Rear Admiral Richard M. Larrabee was on the Sixty-Second Floor

9/11

By Wendy Laursen 2016-09-09 18:48:15

Richard M. Larrabee served as the Director of the Port Commerce Department of The Port Authority of New York and New Jersey at the time of the September 11, 2001, attacks.  He was in his 62nd floor office when the first tower was hit and the building started to rock.  He was able to escape and made it through the dust, smoke and debris, and was part of the evacuation of 800,000 people from Lower Manhattan by an impromptu rescue effort by police and fire boats, ferries and private vessels.

MarEx spoke to Larrabee about his experiences.

What were your first sights as you evacuated the building?

My office was in the southwest corner of the 62nd floor of World Trade Center 1 (WTC1).  I was in my office having a meeting with one of my staff, when the first plane hit the building.  We did not know what happened, but we did experience the building shake, causing items to fall off my desk. It rocked back and forth for a period before settling down. 

Out the window we saw flaming debris and other objects in the air.  Keep in mind that from that level of the building you could see great distances, but it was very hard to see the ground below us. We knew something catastrophic had happened but did not know what caused it.

There were about 100 Port Commerce Department personnel that worked for me on that floor. Many of them had gone through the 1993 bombing of the WTC, and no one needed to be convinced to leave. Staff were instructed to go to the predetermined stairwell and get out of the building. After ensuring that everyone was out, I started down the stairwell, down 62 flights of stairs to the main level of the building. 

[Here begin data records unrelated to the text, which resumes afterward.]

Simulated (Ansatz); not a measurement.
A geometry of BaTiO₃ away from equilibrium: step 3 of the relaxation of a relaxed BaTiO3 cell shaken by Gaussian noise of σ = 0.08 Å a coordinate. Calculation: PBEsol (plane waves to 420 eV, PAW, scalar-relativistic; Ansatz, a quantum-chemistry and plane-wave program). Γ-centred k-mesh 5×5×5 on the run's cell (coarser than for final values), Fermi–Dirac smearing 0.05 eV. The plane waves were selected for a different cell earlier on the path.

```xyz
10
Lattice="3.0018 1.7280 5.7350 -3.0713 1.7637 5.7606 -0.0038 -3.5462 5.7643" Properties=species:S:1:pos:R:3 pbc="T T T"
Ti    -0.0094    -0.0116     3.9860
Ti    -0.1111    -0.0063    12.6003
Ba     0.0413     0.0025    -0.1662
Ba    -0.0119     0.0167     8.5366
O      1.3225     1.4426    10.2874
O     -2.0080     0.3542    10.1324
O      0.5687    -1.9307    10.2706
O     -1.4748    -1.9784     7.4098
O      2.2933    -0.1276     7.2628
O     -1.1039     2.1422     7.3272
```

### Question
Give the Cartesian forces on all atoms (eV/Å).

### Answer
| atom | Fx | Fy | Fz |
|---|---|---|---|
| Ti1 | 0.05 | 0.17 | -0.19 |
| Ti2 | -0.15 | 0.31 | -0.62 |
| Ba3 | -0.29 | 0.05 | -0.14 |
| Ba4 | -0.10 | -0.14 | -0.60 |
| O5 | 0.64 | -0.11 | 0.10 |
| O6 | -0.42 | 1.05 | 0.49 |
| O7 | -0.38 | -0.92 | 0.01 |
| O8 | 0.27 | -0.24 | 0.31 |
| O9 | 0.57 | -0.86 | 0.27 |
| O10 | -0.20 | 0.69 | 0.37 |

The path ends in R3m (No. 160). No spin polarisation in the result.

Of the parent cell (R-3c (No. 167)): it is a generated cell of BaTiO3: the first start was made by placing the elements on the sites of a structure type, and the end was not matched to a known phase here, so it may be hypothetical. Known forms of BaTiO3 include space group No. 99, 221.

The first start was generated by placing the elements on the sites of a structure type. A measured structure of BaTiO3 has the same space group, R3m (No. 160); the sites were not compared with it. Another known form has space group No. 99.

The stairwells were filled with people going down. There was some smoke, the lights were on and there was little panic for most of the descent. Keep in mind that we still did not know what happened, did not realize that this was a terrorist attack, and were all led to believe over the years that even if a commercial plane were to hit one of the towers, because of it's design and construction, the building would not come down.

What does stick in my mind was the presence of NYC Fire Fighters, with all of their gear, going up the stairs, as we were going down.

What happened when you got out of the building?

By the time I made it to the ground floor, most of the department staff had spread out and were exiting the building. My first thought was to call home and tell my wife that I was ok.  I did get through, and because she was not home, I left a message. 

By this time, we were aware that it was a commercial airliner that hit the building and that WTC2 had also been hit. I went to the lobby of the hotel that was part of the WTC complex where I met with most of the senior leadership of the Port Authority. We were discussing plans for where to go when suddenly, there was a loud noise, almost like an explosion, it got dark and I was knocked to the ground. 

Someone fell on top of me and we laid there for what seemed like forever before the noise stopped. It was still dark, the person who fell on me turned out to be a NYC Fire Fighter and together he and I crawled out of the building. What I thought had been a bomb turned to be WTC2 falling on top of the hotel.

I worked my way down to the Battery in lower Manhattan and found myself at the Coast Guard building at the very end of the Battery.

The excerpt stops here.